Imagine: This summer vacation, don’t be afraid to let kids be bored
Kids need to be bored. Stillness and solitude is essential to their growth and it is a milestone they have to cross to reach a rich inner life of contemplation and creativity.
The other day I met a young mother who has two little kids and in our conversation, I asked her an innocuous question (or that’s what I thought): “What are you doing these summer holidays?” Her breathless answer left me reeling. In the six weeks that the kids were off school, she had signed them for workshops, planned a holiday abroad which would fit in summer camps, get back home for creative writing classes and finish homework and summer projects. And did I tell you that she had come to meet me as she felt that she was not doing enough for her kids? I could just gape in wonder as she wrung her hands with guilt wondering what else she could fit in their schedule so that “they could get the best out of their summer holidays” and “not be bored”.
Why are we so afraid of our children becoming bored? It is as if in some ways it shows how inadequate we have been as parents. The child has to just mutter the words “I am bored” for the parents to go into panic mode and start belting out, “Why don’t you…?” “Lets do…”, “I can make…”, till the time the bored monster is restrained and muted with frenzied activity.
No wonder our children’s lives are becoming more and more about seeking excitement. Those little hungry brains, hands and eyes are always looking for steady dose of highs that can keep them buzzing. As parents, we feel we are failing them if we are not providing it to them constantly.
On one hand, it burns us out as we are constantly on the go – planning, organising, ferrying them and on the other hand, it deprives our children of downtime – time to do nothing and just be.
I grew up in a small town in the mountains where school holidays were relished to the last day. And when I look back and try to figure out what I really did during that stretch of three months, I am at a complete loss. However, the images are so clear in my mind that if I close my eyes, I am there. Lugging the books to our favourite nook in the hills, spending the whole day reading, chatting, singing, dreaming, giggling, eating, finding shapes and stories in the clouds, trudging back home again in the evening to start all over again the next morning. Eventless, but hugely nourishing.

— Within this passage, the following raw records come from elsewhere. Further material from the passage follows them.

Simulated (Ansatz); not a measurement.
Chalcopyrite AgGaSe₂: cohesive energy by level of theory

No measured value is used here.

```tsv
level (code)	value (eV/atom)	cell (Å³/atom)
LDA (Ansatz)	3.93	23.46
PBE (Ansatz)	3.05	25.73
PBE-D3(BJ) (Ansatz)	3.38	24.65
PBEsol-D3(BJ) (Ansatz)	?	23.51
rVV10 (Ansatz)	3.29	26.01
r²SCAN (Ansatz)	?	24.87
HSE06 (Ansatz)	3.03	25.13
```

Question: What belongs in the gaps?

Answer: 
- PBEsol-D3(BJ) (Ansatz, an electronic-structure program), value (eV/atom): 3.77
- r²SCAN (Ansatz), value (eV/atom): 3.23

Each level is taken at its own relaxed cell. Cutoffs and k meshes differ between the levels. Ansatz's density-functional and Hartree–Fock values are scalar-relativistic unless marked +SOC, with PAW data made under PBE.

It is different now, isn’t it? The mention of summer holiday sends most parents into a panic. And in no time, we have a tight schedule ready for the six weeks looming ahead of us. Theatre workshops, music classes, swimming coaching, summer camps, tennis crash courses. The options are many and we start filling up their days with hectic schedules, which could be the envy of any army general. It releases us of any sense of guilt and we can go on with our regular lives, safe in the knowledge that “at least they are doing something constructive”. But are they?
Drip versus dazzle
There is a cluster of neurons in the brain called ‘nucleus accumbens’ which moderates the dopamine levels in our system. Dopamine is the neurotransmitter for reward, thrill and happiness in our brain (that is what is firing when you bite into your favourite chocolate). Now a child brought up on “dripping dopamine” tolerates boredom well and learns to seek it from within, digging deep to connect to his or her creativity, flight of imagination and resourcefulness. She could take to reading, painting, dreaming, plotting stories, basically contended to “be”.
On the other hand, a child brought up on constant “dazzling dopamine” is averse to boredom and constantly craves that buzz from the external world — video games, checking Instagram likes, adventure parks, new toys, travel to exciting places — the lack of which causes frustration and despair. This can become a problem as it is exhausting for their systems without any downtime for restoration or repair.